Recall that for each subexpression \(\textsf{oexpr}_n(\bar{y})\) in the original problem, corresponding to a node n, there is an expression \(\textsf{rexpr}_n(\bar{y}, \bar{w})\) involving new variables from the reduced problem. Suppose a node n corresponds to an expression \(f(u_1, \ldots , u_n)\) in the original problem, and the graph implementation of f introduces new variables \(\bar{v}\). For each \(v_j\), we need to devise an interpretation \(\textsf{interp}_{v_j}(\bar{y})\). To start with, \(\textsf{sol}_f\) provides a solution to \(v_j\) in terms of the arguments \(u_1, \ldots , u_n\). For each of these arguments, \(\textsf{rexpr}\) provides a representation in terms of the variables \(\bar{y}\) and other new variables. Composing these, we get an expression \(\textsf{e}(\bar{y}, w_1, \ldots , w_{\ell })\) for \(v_j\) in terms of the variables \(\bar{y}\) of the original problem and new variables \(w_1, \ldots , w_{\ell }\). Recursively, we find interpretations \(\textsf{interp}_{w_k}(\bar{y})\) of each \(w_k\), and define \(\textsf{interp}_{v_j}(\bar{y})\) to be \(\textsf{e}(\bar{y}, \textsf{interp}_{w_1}(\bar{y}), \ldots , \textsf{interp}_{w_{\ell }}(\bar{y}))\). In other words, we read off the interpretation of each new variable of the reduced problem from the intended solution to the graph equation, which may, in turn, require the interpretation of other new variables that were previously introduced.

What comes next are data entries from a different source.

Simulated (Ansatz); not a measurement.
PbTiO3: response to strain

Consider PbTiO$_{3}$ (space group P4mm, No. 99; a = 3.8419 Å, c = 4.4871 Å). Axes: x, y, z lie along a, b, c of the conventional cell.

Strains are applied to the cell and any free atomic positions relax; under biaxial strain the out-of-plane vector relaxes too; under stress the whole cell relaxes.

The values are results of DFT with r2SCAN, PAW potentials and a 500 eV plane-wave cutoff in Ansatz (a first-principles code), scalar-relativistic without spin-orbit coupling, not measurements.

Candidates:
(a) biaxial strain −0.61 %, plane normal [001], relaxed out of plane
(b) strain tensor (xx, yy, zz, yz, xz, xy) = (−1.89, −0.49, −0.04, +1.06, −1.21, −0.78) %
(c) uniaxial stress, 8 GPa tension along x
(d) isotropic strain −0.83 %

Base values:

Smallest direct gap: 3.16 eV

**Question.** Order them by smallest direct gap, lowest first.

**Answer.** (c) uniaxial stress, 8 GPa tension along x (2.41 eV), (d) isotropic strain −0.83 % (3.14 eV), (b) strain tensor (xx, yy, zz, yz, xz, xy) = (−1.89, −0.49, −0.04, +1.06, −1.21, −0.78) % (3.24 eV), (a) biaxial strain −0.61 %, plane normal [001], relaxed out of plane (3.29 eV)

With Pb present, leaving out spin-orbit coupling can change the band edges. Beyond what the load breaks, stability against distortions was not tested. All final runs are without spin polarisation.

In the end, the forward map \(\varphi \) is the function that maps the variables \(\bar{y}\) in the original problem to the tuple \((\bar{y}, \textsf{interp}_{z_1}(\bar{y}), \dots , \textsf{interp}_{z_m}(\bar{y}))\), where \(z_1, \ldots , z_m\) are the new variables. To show that \((\varphi , \psi )\) is a strong equivalence, we must show that for any feasible point \(\bar{y}\) of the original problem, \(\varphi (\bar{y})\) is a feasible point of the reduced problem. This follows from the solution correctness requirement above. We also need to show that if \(f(\bar{y})\) is the objective function of the original problem and \(g(\bar{y}, \bar{z})\) is the objective function of the reduced problem, \(g(\varphi (\bar{y})) \le f(\bar{y})\). In fact, the solution correctness requirement enables us to prove the stronger property \(g(\varphi (\bar{y})) = f(\bar{y})\). Finally, we need to show that for any feasible point \(\bar{y}, \bar{z}\) of the reduced problem, the tuple \(\bar{y}\) is a feasible point of the original problem and \(f(\bar{y}) \le g(\bar{y}, \bar{z})\). To do that, we recursively use the optimality requirement to show \(\textsf{rexpr}_{n}(\bar{y},\bar{z}) \ge \textsf{oexpr}_{n}(\bar{y})\) whenever the node n marks a convex expression or an affine expression in the role of a convex expression, and \(\textsf{rexpr}_{n}(\bar{y},\bar{z}) \le \textsf{oexpr}_{n}(\bar{y})\) whenever the node n marks a concave expression or an affine expression in the role of a concave expression.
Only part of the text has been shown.